I don’t have a lot of definitive favorites. I have a favorite movie for every genre, time period, and situation. I have a different favorite song every year. I don’t even have one favorite color. (For the record: hot pink and black.) But I have a favorite book. Only one. Only Gatsby.

Today, Baz Luhrmann’s film version of The Great Gatsby opens in theaters. Today, the world is introduced to Leonardo DiCaprio’s Jay Gatsby. I actually have no doubt that DiCaprio will make a compelling Gatsby, but he won’t be my Gatsby.

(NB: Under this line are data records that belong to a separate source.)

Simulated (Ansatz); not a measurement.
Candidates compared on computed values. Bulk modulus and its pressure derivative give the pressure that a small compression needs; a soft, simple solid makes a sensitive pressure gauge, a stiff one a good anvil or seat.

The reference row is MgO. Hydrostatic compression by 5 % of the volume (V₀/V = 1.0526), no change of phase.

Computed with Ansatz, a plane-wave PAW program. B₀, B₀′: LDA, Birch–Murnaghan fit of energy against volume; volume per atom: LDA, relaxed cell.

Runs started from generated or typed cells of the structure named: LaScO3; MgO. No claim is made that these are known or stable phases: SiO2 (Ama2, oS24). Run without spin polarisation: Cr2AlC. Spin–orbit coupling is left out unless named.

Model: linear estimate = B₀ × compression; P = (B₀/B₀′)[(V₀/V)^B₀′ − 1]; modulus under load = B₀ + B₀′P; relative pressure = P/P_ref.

No, my Gatsby lives only in the pages of my dog-eared paperback copy of F. Scott Fitzgerald’s masterpiece. I met my Gatsby during a rainy Easter vacation week when I was 13, and it was love at first read. Gatsby turned out all right in the end, and I turned out all right because of the myriad of things he taught me and continues to teach me 11 years after I first discovered his story.

My Gatsby taught a 13-year-old little girl about the importance of dreaming and doing everything you can to achieve that dream. My Gatsby taught a 17-year-old high school senior to remember to pick a goal worthy of being chased with your whole heart. My Gatsby and his fate taught a 21-year-old college student to balance romanticism with pragmatism. My Gatsby continues to teach me today, at 24 years old, about the true meaning of greatness and the way one life can significantly alter the course of another.

As I grew up, I realized that The Great Gatsby isn’t really Gatsby’s story at all. It’s Nick Carraway’s. And, in being Nick’s story, it’s our story. We’re all Nicks each time we encounter Gatsby on the page, trying to figure out what to make of this mysterious man, judging his actions against our own values, and ultimately being changed in whatever small way we allow ourselves to be changed by having encountered his innocence and fervent belief in a singular dream.

That’s the true greatness of Gatsby—he’s whoever you want him to be. For some, he’s an empty, naive fraud chasing after a horrible woman who deserves the fate he gets. For others, Gatsby is a dreamer whose ability to dream in a world that has no place for such innocent belief any longer makes him a hero. For me, my Gatsby is a tragic hero—a man whose spirit couldn’t survive in such a careless world but was strong enough to change at least one person for the better.